Advent Sunday 4: Peace, the Shepherd's Candle: Why Peace?


 First, because that is what the angel announced to the shepherds:

13 Suddenly a great company of the heavenly host appeared with the angel, praising God and saying,

14 “Glory to God in the highest heaven,
    and on earth peace(L) to those on whom his favor rests.”

15 When the angels had left them and gone into heaven, the shepherds said to one another, “Let’s go to Bethlehem and see this thing that has happened, which the Lord has told us about.” (NIV)

In short, the Messiah is here, glory to God and on earth peace. That is the blessing; that is the future. A blessing like that from God is not a wish, it is a prophecy. 

But why peace? Because men are at war with themselves and God. I heard a recommendation for the book A World Undone: The Story of the Great War (from David French). I got it as a birthday present to myself. Of course, it is over 700 pages and I'm only up 66, but I also recommend it. WWI has always mystified me:  what were they fighting over and who was really fighting whom (except England fighting Germany which was weird since the English king was German). No wonder I was mystified: it was a mess. Serbians Slavs, Austrians, Germans, Russians, French, British, Italians, all with spaghetti-like alliances because of family connections and centuries long (or shorter) animosities due to Napoleon, or the Reformation, or this or that, or just ethnic and religious group hatred (especially in terms of the Balkans). And in the 1990s, the Balkans were still fighting.  

Their fighting makes no sense from a 2021 U.S. South point of view. Sometimes there was a dispute over a piece of land, and sometimes over ..... some historical incident (I think). Or just power.  But they were willing to go to war and kill and maim and destroy and expend millions in resources over whatever it was--even though they had been doing it for centuries already. 

I have to say I don't know why the Europeans think themselves so superior in this regard. But that's a different point; it does serve to support that an American today finds fault with other nations, the core of war and therefore lack of peace. 

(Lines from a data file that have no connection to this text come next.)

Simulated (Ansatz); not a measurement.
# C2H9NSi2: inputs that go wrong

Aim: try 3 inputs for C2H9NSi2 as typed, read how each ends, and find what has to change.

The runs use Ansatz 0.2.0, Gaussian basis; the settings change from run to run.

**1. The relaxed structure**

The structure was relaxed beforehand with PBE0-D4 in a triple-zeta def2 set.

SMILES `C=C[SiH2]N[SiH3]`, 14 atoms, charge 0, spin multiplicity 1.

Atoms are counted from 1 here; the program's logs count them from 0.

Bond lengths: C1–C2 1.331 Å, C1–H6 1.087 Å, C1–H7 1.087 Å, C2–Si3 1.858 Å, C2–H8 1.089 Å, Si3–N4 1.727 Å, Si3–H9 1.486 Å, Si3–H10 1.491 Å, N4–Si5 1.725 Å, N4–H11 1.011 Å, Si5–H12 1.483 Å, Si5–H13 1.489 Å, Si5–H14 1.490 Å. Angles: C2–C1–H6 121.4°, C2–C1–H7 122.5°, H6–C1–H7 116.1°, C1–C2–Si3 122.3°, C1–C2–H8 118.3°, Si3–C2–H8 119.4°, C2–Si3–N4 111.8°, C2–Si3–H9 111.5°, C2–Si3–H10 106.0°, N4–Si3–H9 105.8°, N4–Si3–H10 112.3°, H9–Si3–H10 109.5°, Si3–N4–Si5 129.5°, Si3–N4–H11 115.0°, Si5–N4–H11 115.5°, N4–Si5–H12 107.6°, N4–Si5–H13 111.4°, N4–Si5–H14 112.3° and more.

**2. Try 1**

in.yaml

Biblical peace is so much more than lack of active war. It is about reconciliation with God, at whom we are most deeply at war. As Christians, the basic war is over, but we keep forgetting that it was won. We were the losers, in one sense, but we were really the winners to the extent our only identification is with Christ, above ethnicity, or race (whatever that means), or nationality, or politics. There should be no antagonisms between us.


Note on images: These are from a Google images search. "Peace" mostly gives one peace symbol variations, secular or Hindu-ish images of peace or meditation; lots of doves (to satisfy the Christians); hands of different ethnic groups; and signs about International Peace Day and such.